Bears vs Lions: 5 Keys to the Game

Bob Warja@@bobwarjaSenior Writer IDecember 26, 2012

GLENDALE, AZ - DECEMBER 23: Jay Cutler #6 of the Chicago Bears throws a pass during pregame against the Arizona Cardinals at University of Phoenix Stadium on December 23, 2012 in Glendale, Arizona. (Photo by Norm Hall/Getty Images)
Norm Hall/Getty Images

Heading into the last week of the season, the Bears find themselves in a difficult position. A win and they still may not make the playoffs. A loss and a regime change may be coming.

But one thing is certain: The Bears need to win this game to have any chance of making the playoffs.

The Lions have lost seven straight games, and at 4-11, they may be heading for a coaching change of their own. Detroit has taken a mighty fall from last year's 10-win playoff team.

Meanwhile, the Bears game is at Noon CT on Sunday, so they will be able to watch to see if they make the playoffs, as the Vikings-Packers game was moved to 3:25pm.

Of course, Chicago has more incentive to win, but the flip side to that means it faces more pressure. The Lions would love to beat the Bears, dashing Chicago's playoff hopes while going out feeling a tiny bit better about themselves.

So let's get to the keys to the game. 

1. The Offense Must Step Up—Are You Listening Alshon Jeffery?

Chicago's offense has been awful this season, and while the defense has helped it overcome this for much of the season, especially against mediocre teams, it will be tougher to win at Detroit than it was against a Cardinals offense that is even worse than the Bears.
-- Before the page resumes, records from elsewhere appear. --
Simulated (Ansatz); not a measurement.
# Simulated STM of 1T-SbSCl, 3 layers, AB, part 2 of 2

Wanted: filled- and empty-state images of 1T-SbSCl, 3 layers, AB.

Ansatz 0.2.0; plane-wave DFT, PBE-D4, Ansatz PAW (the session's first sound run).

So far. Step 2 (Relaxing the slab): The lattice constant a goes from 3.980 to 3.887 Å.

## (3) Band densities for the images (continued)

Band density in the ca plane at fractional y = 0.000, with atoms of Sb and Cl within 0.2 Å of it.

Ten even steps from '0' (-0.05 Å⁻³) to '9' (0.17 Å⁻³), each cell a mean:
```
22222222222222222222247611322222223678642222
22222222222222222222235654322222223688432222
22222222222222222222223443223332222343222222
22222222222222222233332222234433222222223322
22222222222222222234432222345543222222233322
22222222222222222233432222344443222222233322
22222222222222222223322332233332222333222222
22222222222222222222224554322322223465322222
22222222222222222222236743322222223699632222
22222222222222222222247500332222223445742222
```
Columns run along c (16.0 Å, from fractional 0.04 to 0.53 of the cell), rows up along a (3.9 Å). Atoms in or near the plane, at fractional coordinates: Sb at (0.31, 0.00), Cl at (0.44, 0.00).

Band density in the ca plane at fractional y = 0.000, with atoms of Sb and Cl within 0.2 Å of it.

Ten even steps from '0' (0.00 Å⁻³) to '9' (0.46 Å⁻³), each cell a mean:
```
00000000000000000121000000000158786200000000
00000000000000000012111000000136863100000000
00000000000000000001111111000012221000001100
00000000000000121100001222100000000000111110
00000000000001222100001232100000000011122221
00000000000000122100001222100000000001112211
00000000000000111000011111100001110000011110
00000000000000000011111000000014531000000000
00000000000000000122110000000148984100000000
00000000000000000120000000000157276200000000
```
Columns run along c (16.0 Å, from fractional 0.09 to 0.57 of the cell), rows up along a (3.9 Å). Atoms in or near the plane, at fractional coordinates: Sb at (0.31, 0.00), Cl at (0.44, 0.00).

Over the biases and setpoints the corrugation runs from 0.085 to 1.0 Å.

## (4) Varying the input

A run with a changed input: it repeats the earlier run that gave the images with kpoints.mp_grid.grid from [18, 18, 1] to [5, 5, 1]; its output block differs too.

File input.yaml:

Matt Forte will be a key to this game, as the Bears will need a balanced attack on offense. He hurt his right ankle on Sunday, the third time this year he has done that. But he was very effective when he did play, although the Cardinals are bad against the run.

With Michael Bush on IR and Kahlil Bell not showing much, the Bears don't want to have to rely on Armando Allen for the bulk of the carries on Sunday.   

Interestingly, both teams are averaging almost exactly the same average amount of points per game (only one point separates them over 15 games). Yet the Lions have almost 1,700 more yards of offense. In fact, they rank second in the NFC in yards per game and first in passing yardage. 

So Detroit will move the ball, and it will be up to the Bears to stop the Lions. One way is to keep them off the field by having the Bears offense get first downs.

It would be helpful if Alshon Jeffery could get going. After being flagged three times for offensive pass interference, Jeffery followed that up by catching only one ball on Sunday, while dropping another catchable pass.

Teams know that Jay Cutler is going to target Brandon Marshall, so Jeffery must be a key alternative weapon for Cutler on Sunday, especially considering that Devin Hester hasn't caught a pass in three of the last four games.

2. How Is Jay Cutler Feeling?

Cutler started last Sunday's game 1-of-11 and just was not sharp all afternoon. Part of that could be related to his neck, which is still stiff at times and probably is affecting his accuracy and strength.

Cutler also has a bad knee, and while most NFL players are nursing injuries this late in the season, the game could boil down to how Cutler is feeling. At least he didn't throw an interception for just the fifth time all year.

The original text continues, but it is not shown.